Add ARCHIVED on tasks

hi don’t you sometimes have this task you know you won’t do in a long time, because that’s a programmed project or first you have to learn something that will take time, but you don’t want put them as a task since it WILL get messy with your tasks of the week. If you don’t tag them as a LATER task it will only get lost in the long logseq database you have. An ARCHIVED task would be better for long term activities and projects.

I tried to do this with waiting but somehow it doesn’t feel right, and it gets messy if you have some client actually waiting or else.

I don’t know if that would suit you and maybe there is even a better way.
But here is how I handle long term tasks…

I separate short-term tasks that come up every day and longer-term plans or projects.

I create TODOs in the journal and work on them as soon as possible. However, as soon as I want to enter a task that requires several individual steps, I create a separate page for this task with the naming schema task.context.project.short-description.YYYYMMDDD.

ATTENTION: I do NOT recommend the dot as a separator because it conflicts with the namespace pages. Fortunately, the separator itself is not the relevant part here.

There are 3 sections on this page for the task:

  • [#C] #BACKLOG.task Short description of the task.
    • :pushpin: Info / Links
    • :brick: ToDos
    • :bookmark_tabs: Protocol

By the way, I create this basic structure with a template.
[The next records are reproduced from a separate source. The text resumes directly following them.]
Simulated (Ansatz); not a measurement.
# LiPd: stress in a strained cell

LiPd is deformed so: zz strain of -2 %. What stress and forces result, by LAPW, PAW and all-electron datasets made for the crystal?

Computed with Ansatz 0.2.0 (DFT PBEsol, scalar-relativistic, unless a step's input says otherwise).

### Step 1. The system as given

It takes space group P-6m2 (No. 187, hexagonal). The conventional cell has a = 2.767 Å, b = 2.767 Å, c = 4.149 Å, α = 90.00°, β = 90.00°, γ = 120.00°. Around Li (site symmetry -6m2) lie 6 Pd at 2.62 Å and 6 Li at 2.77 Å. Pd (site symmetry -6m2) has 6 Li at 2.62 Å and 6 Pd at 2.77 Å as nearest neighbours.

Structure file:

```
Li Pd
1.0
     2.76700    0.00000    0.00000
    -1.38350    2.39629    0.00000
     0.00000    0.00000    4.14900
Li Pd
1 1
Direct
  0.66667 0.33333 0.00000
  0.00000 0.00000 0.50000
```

Under ToDos I then enter the individual steps for the task. If there are dependencies - as in your example - I would perhaps enter something like…

  • :brick: ToDos
    • TODO learn something
    • WAITING till learning is finished
    • TODO use the new knowledge to do something

Maybe I would do without the WAITING step altogether, because the steps are worked through from the top to the bottom anyway.

What is the advantage now or how could this solve your problem? The separation prevents that all the single steps for a bigger tasks are mixed up with the small single tasks in the journal.

I organise the long-term tasks and projects quite differently.
(1) To push these topics forward, I reserve time slots in the calendar and refer to the task page in Logseq. Without reserved time slots, I would have all the tasks in Logseq - but I would find far too little time to really make progress.
(2) With the tag “BACKLOG.task” I also have a page that collects ALL tasks of this kind. In addition, I have a few queries on this page that list these tasks according to priority.

At least, this is a system that works well for me.